After catching last week’s punk show at the San Francisco Public Library, I stopped by the zine-making tables set up right outside the auditorium. For the uninitiated, zines are essentially little self-published, printed, or photocopied magazines. As someone who hung out in coffee shops in the late 90s and early 2000s, I always enjoyed reading the various zines that would sometimes appear, usually sitting in a stack right next to the alternative weeklies. I'd flip through the pages, which were usually a mix of angst and hyperlocal neighborhood stories. Thinking about this reminded me of a specific collection in the San Francisco Public Library that I'd been meaning to check out: the Little Zine Library.

I found out the Zine Library was in the Special Collections room on the sixth floor. When I walked in, I discovered I couldn’t just browse all the zines on a display or set of shelves. The person at the desk handed me a pencil and a printed catalog, and I would need to write down the names of the zines I wanted to look at. I flipped through the listings, writing down titles that caught my eye. I didn't come looking for anything specific, so I gravitated toward zines from San Francisco and Portland in the 90s and 2000s. Once I'd filled out my list, another staff member took it, disappeared into the back somewhere, and returned about ten minutes later carrying boxes of zines to my table.

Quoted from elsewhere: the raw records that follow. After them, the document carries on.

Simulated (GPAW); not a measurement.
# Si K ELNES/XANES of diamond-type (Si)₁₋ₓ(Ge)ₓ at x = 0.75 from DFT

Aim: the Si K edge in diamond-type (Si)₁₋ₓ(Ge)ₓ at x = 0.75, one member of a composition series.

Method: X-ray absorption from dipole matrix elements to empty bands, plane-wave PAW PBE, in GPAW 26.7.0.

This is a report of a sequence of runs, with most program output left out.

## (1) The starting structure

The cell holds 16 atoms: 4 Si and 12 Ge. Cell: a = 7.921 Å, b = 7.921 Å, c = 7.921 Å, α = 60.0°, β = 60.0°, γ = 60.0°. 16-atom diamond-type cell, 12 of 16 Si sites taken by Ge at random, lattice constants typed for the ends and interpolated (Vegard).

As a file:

Sitting there with those boxes was a dramatic contrast to the digital present. Each zine was a physical object that someone had assembled by hand. Creators handwrote or typed every sentence onto the page. The formats varied wildly with different page sizes, paper textures, binding methods, and cover art. Some zines changed their entire design and format between issues, as if the creator had become a different person since the last one. In an era where every corporate logo and typeface has converged into the same sans-serif font and bland color palette, these zines were artifacts from a world that wasn’t so visually homogeneous.

Reading through them was like opening a time capsule from a specific neighborhood and year. One zine recounted a specific house show in Portland, and how all of their friends wanted to move there after attending the show. Another zine cataloged places to have sex in public in San Francisco, the kind of piece that would never appear in a mainstream publication. The writing here was unfiltered because there was no filter to pass through. It was just someone with something to say and access to a photocopier.

Something about reading their typed or handwritten words on paper made it all feel very personal. These were the joys and struggles of a real individual. I was sitting with someone's physical creation, holding the same pages they had once cut and stapled together. Even though the writing wasn’t always spectacular, it was very engaging. The words had more weight to them when they weren’t something I would just scroll past in an infinite feed.

One of my favorite finds was an early 90s hip hop magazine called “The Bomb Hip-Hop Magazine.” The writers were discussing albums like Warren G's Regulate and Biggie's Ready to Die just after those albums were released. This was before anyone had declared them classics and there were no YouTube tastemakers telling them what to think. The takes were much more raw and without fluffy language. Apparently DJ Shadow had written for this magazine at some point. 

The Little Zine Library is worth the trip for anyone tired of the infinite slop feed. These zines are proof that people once made things simply because they wanted to make them, even if there were no big brand deals or ability to monetize them. Every page feels intentional and unique. The library keeps them carefully preserved, waiting in boxes for someone who wants to revisit this time period.